Is spark.driver.memory per Job or shared across jobs? You should do load testing before setting this?

Thanks & regards

On Sun, Mar 24, 2019 at 3:09 PM Pat Ferrel <pat@occamsmachete.com> wrote:

2 Slaves, one of which is also Master.

Node 1 & 2 are slaves. Node 1 is where I run start-all.sh.

The machines both have 60g of free memory (leaving about 4g for the master process on Node 1). The only constraint to the Driver and Executors is spark.driver.memory = spark.executor.memory = 60g

BTW I would expect this to create one Executor, one Driver, and the Master on 2 Workers.

From: Andrew Melo <andrew.melo@gmail.com>
Reply: Andrew Melo <andrew.melo@gmail.com>
Date: March 24, 2019 at 12:46:35 PM
To: Pat Ferrel <pat@occamsmachete.com>
Cc: Akhil Das <akhld@hacked.work>, user <user@spark.apache.org>
Subject:  Re: Where does the Driver run?

Hi Pat,

On Sun, Mar 24, 2019 at 1:03 PM Pat Ferrel <pat@occamsmachete.com> wrote:
Thanks, I have seen this many times in my research. Paraphrasing docs: “in deployMode ‘cluster' the Driver runs on a Worker in the cluster”

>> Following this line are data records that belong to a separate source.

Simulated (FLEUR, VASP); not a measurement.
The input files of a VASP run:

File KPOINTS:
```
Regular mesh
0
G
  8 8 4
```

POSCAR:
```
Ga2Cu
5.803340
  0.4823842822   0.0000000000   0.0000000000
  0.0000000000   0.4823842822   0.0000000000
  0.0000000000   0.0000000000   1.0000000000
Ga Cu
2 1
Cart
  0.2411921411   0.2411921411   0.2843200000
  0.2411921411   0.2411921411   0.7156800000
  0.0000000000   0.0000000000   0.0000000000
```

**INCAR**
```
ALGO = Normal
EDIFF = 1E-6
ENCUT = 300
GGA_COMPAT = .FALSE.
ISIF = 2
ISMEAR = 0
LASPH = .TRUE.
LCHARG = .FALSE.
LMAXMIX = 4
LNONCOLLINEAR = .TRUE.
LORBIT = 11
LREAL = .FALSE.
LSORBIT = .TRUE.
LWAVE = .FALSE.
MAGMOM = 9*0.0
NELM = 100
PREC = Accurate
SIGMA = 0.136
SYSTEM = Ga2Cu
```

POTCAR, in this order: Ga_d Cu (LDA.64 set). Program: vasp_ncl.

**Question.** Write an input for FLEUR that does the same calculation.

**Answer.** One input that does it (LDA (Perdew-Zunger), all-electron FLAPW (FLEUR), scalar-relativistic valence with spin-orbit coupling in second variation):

When I look at logs I see 2 executors on the 2 slaves (executor 0 and 1 with addresses that match slaves). When I look at memory usage while the job runs I see virtually identical usage on the 2 Workers. This would support your claim and contradict Spark docs for deployMode = cluster.

The evidence seems to contradict the docs. I am now beginning to wonder if the Driver only runs in the cluster if we use spark-submit????

Where/how are you starting "./sbin/start-master.sh"?


From: Akhil Das <akhld@hacked.work>
Reply: Akhil Das <akhld@hacked.work>
Date: March 23, 2019 at 9:26:50 PM
To: Pat Ferrel <pat@occamsmachete.com>
Cc: user <user@spark.apache.org>
Subject:  Re: Where does the Driver run?

If you are starting your "my-app" on your local machine, that's where the driver is running.


On Sun, Mar 24, 2019 at 4:13 AM Pat Ferrel <pat@occamsmachete.com> wrote:
I have researched this for a significant amount of time and find answers that seem to be for a slightly different question than mine.

The Spark 2.3.3 cluster is running fine. I see the GUI on “http://master-address:8080", there are 2 idle workers, as configured.

I have a Scala application that creates a context and starts execution of a Job. I *do not use spark-submit*, I start the Job programmatically and this is where many explanations forks from my question.

In "my-app" I create a new SparkConf, with the following code (slightly abbreviated):

      conf.set(“deployMode”, “cluster”)
      // other settings like driver and executor memory requests
      // the driver and executor memory requests are for all mem on the slaves, more than 
      // mem available on the launching machine with “my-app"
      val jars = listJars(“/path/to/lib")

When I launch the job I see 2 executors running on the 2 workers/slaves. Everything seems to run fine and sometimes completes successfully. Frequent failures are the reason for this question.

Where is the Driver running? I don’t see it in the GUI, I see 2 Executors taking all cluster resources. With a Yarn cluster I would expect the “Driver" to run on/in the Yarn Master but I am using the Spark Standalone Master, where is the Drive part of the Job running?

If is is running in the Master, we are in trouble because I start the Master on one of my 2 Workers sharing resources with one of the Executors. Executor mem + driver mem is > available mem on a Worker. I can change this but need so understand where the Driver part of the Spark Job runs. Is it in the Spark Master, or inside and Executor, or ???

The “Driver” creates and broadcasts some large data structures so the need for an answer is more critical than with more typical tiny Drivers.

Thanks for you help!